In astrodynamics and aerospace, a delta-v budget is an estimate of the total change in velocity (delta-v) required for a space mission. It is calculated as the sum of the delta-v required to perform each propulsive maneuver needed during the mission. As input to the Tsiolkovsky rocket equation, it determines how much propellant is required for a vehicle of given empty mass and propulsion system.
Delta-v is a scalar quantity dependent only on the desired trajectory and not on the mass of the space vehicle. For example, although more fuel is needed to transfer a heavier communication satellite from low Earth orbit to geosynchronous orbit than for a lighter one, the delta-v required is the same. Delta-v is also additive, as contrasted to rocket burn time, the latter having greater effect later in the mission when more fuel has been used up.
Tables of the delta-v required to move between different space regime are useful in the conceptual planning of space missions. In the absence of an atmosphere, the delta-v is typically the same for changes in orbit in either direction; in particular, gaining and losing speed cost an equal effort. An atmosphere can be used to slow a spacecraft by aerobraking.

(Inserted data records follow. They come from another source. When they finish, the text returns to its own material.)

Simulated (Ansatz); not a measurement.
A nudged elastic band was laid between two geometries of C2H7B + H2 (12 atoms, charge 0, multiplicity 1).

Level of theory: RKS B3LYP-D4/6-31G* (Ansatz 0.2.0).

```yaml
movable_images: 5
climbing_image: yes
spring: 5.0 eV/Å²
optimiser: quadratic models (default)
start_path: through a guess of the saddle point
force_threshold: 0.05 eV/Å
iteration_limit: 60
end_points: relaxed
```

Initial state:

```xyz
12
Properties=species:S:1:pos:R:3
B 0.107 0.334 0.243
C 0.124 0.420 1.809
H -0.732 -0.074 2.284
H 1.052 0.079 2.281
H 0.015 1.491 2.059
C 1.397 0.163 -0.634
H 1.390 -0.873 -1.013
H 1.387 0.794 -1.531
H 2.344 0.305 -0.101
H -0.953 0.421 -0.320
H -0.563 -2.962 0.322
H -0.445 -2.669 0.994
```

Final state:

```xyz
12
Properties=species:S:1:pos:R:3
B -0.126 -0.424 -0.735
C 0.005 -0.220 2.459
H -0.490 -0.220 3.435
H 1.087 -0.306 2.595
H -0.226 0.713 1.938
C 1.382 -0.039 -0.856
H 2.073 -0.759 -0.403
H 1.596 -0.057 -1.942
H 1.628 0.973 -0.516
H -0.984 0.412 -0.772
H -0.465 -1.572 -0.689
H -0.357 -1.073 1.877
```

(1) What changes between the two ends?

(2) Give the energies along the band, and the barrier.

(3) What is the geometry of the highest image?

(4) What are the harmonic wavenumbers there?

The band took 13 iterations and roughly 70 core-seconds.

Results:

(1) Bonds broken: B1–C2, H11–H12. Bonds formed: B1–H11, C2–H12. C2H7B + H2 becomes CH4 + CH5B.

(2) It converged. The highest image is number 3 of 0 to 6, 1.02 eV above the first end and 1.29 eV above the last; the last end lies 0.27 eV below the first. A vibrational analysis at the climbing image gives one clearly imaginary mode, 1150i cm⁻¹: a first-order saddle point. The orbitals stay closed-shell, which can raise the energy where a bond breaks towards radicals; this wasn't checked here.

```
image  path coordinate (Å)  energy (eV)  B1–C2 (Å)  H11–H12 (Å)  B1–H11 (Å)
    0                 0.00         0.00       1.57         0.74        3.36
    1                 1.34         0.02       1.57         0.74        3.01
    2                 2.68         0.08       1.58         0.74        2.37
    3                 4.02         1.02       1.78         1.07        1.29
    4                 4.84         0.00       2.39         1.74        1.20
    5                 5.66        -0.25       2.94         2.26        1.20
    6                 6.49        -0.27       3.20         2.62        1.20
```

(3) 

A typical delta-v budget might enumerate various classes of maneuvers, delta-v per maneuver, and number of each maneuver required over the life of the mission, then simply sum the total delta-v, much like a typical financial budget. Because the delta-v needed to achieve the mission usually varies with the relative position of the gravitating bodies, launch windows are often calculated from porkchop plots that show delta-v plotted against the launch time.